First it was the combatant (Halifax Shipyard) and non-combatant (Seaspan Shipyard) ships, announced last year as part of the NSPS (National Ship Procurement Strategy) both of which will inject major money into the economy for a long time to come. The government finally woke up to the fact that shipyard's are good for the economy, and became willing to build not just ships, but a whole shipbuilding industry. How that will work out in the long term remains to be seen, but it cannot be denied that we will get a whole bunch of new ships for the navy and Coast Guard, and a vastly upgraded shipbuilding industry. Whether it will pay back a return on the government's investment is a moot point, since it is so far beyond any one government's normal planning process. It is a kind of Keynesian attitude of leaving it to future generations to worry about.
Irving Shipbuilding's Halifax yard is a beehive of activity already, where it is expanding northward to build the bigger ships.
The research ship CCGS Alfred Needler is one of the ships to be replaced under the larger NSPS announcement. The new ship will be built in Vancouver.
Second was the announcement in February that $360 mn will be put into 18 Coast Guard ships to upgrade them and give then life extensions. This includes the four heavy icebreakers (Amundesn is already done now. Because of engine failures last year it had a major rebuild at St.Catharines over the winter.)

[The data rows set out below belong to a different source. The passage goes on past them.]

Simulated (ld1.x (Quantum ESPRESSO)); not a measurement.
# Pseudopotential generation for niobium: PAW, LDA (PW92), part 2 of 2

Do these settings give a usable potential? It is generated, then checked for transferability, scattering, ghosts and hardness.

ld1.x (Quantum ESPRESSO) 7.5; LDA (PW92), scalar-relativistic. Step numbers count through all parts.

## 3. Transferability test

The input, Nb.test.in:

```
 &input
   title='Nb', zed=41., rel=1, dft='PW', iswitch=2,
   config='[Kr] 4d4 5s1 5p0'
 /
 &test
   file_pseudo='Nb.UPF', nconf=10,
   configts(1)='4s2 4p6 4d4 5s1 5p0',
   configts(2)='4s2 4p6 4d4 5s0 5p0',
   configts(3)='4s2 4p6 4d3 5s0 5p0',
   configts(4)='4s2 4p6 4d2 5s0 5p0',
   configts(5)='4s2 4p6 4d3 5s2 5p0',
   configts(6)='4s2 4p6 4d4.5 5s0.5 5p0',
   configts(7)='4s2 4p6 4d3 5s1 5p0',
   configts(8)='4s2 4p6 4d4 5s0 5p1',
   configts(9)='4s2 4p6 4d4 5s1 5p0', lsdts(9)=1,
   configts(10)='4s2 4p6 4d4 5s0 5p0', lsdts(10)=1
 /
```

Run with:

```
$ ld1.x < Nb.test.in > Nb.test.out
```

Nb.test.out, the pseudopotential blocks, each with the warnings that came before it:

CCGS Edward Cornwallis is one of the six multi-tasked vessels to get a life extension.
Wednesday's announcement of $488 mn for Coast Guard small ships and craft, under 1,000 tonnes, which will not be built by Irving or Seaspan (that was also part of NSPS) will see 18 to 21 new boats added in the next seven years. These would not be good fits for the big yards anyway, and it was NSPS strategy to give some boatbuilding yards and some smaller shipyards some needed business too.
Still to come are new tugs for the navy, both large and small. We are sure to get that announcement fairly soon as the summer spending continues.
The navy will be replacing all its tugs (large and small) and its fireboats.
Meanwhile there are some puzzles. Such as CCGS Matthew which has not re-entered service this year after its winter layup. The survey ship has not been mentioned in any announcements, so presumably it is idled by lack of funds.Built in 1991 it is one of the newest ships in the CCG/DFO and and uniquely a hydrographic ship - it doesn't seem to perform any other function, and recent government cuts may be to blame.
A forlorn CCGS Matthew sits alongside BIO- not in service this summer. That is Halifax Traffic VTS station on the hill behind.